Forest Supervisor issues Decision on South Pioneer Fire Salvage and Reforestation Environmental Assessment

Release Date: Jul 11, 2017  

Contact(s): Venetia Gempler 208-373-4105

Boise, Idaho, July 11, 2017—Boise National Forest Supervisor Cecilia Seesholtz signed the Decision Notice and Finding of No Significant Impact (FONSI) for the South Pioneer Fire Salvage and Reforestation Project July 10, 2017, selecting Alternative B (Proposed Action) with modifications. Modifications made in the Decision Notice were in response to a changed condition caused by high spring flows and runoff in June that resulted in damage to NFS road 312 and loss of corresponding vehicle access north of the damaged road. Changes are discussed in detail in the Decision Notice and FONSI posted on the project website:


Implementing Alternative B, as modified in the July 10, 2017, Decision Notice/FONSI, will:

  • Reduce hazard trees along roads and trails on about 7847 acres through a combination of treatments including salvage and fell and leave

  • Salvage additional dead trees on 3,971 acres

  • Decommission 4.4 miles of unauthorized routes causing resource damage

  • Re-establish forested conditions by planting trees on 12,571 acres, naturally regenerating 4,703 acres

  • Restore whitebark pine on 294 acres

  • Restore riparian vegetation on 37 acres


“We know that when we engage our stakeholders throughout the planning phase of a project, we make better decisions,” said Brant Petersen, Idaho City District Ranger. “We regularly met with our local collaborative group, the Boise Forest Coalition, tribal and timber industry representatives; County commissioners; state agencies and other interested stakeholders. A 30-day comment period on the Environmental Assessment was included in the extensive public involvement efforts implemented from October 2016 through June 2017. These efforts helped inform the development of the Proposed Action and understand the effects of implementing actions included in the decision.”


District Rangers from both the Idaho City and Lowman Ranger Districts hosted field trips with a wide range of people to discuss the proposed action and the Forest’s intent to request an Emergency Situation Determination (ESD). During the analysis process for Environmental Assessment preparation, Forest representatives met formally and informally with groups to discuss the project when requested and participated in public forums to share presentations about the Project. “We truly appreciate the hard work and thoughtful collaboration our partners put into helping us developing this project,” said Petersen.

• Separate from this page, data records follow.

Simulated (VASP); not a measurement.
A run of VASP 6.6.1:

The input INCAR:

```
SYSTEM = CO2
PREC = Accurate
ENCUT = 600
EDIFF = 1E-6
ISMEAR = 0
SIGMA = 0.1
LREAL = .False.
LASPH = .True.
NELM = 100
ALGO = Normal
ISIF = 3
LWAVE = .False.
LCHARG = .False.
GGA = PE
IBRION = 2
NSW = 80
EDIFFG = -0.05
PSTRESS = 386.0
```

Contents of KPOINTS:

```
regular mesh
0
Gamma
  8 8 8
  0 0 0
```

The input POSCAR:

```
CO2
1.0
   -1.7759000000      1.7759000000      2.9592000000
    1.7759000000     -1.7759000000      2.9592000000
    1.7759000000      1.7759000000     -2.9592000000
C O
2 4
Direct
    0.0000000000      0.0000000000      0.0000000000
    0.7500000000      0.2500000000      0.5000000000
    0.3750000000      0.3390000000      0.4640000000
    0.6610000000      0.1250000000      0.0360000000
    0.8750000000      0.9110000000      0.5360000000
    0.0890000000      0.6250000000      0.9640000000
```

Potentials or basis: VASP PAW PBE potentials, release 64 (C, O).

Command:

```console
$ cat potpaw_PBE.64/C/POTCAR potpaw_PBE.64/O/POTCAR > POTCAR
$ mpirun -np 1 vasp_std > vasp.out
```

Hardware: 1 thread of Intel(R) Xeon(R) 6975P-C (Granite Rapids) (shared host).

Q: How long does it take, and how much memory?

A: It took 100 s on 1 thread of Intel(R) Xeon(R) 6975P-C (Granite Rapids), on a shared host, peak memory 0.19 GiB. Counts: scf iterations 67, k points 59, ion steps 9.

An Emergency Situation Determination is defined at 36 CFR 218.21(b) as: A situation on National Forest System (NFS) lands for which immediate implementation of a decision is necessary to achieve one or more of the following: 

1)  Relief from hazards threatening human health and safety

2)  Mitigation of threats to natural resources on NFS or adjacent lands

3)  Avoiding a loss of commodity value sufficient to jeopardize the agency's ability to accomplish project objectives directly related to resource protection or restoration.


Authority to authorize an ESD rests solely with the Chief and Associate Chief of the Forest Service. Current regulations at 36 CFR 218.21(d) identify that when an emergency situation exists with respect to all or part of a proposed project, the proposed action shall not be subject to the predecisional review (objection) process and may be implemented immediately following notification of the decision. 


"Throughout the planning process, we discussed with stakeholders the timing of hazard tree removal and salvage harvest and how critical it is to achieving the purpose and need for the South Pioneer Project, “ said Cecilia Seesholtz, Forest Supervisor of the Boise National Forest. “The combination of my Decision and approval of the ESD by the Chief of the Forest Service May 31, 2017, allows immediate implementation.”


“Doing the work immediately this field season recovers the greatest wood product value from hazard and dead trees salvaged before deterioration occurs. It is essential to recover this value so we can accomplish project objectives for hazard tree treatments; watershed improvements; and forest restoration, including reforestation.”


“The South Pioneer Project is known for its high concentration recreation use year-round,” said Seesholtz. “Operations will reduce risks and improve public access to the yurts, operated by Idaho Department of Parks and Recreation, multiple motorized and non-motorized winter and summer trails and trailheads and popular campgrounds along Idaho State Highway 21.”


With the ESD approval, the Forest is moving forward with project implementation, including the award of hazard and dead tree salvage sale contracts, following issuance of the South Pioneer Project Decision Notice/FONSI signed July 10, 2017, and notifying stakeholders of the decision through this news release and other venues.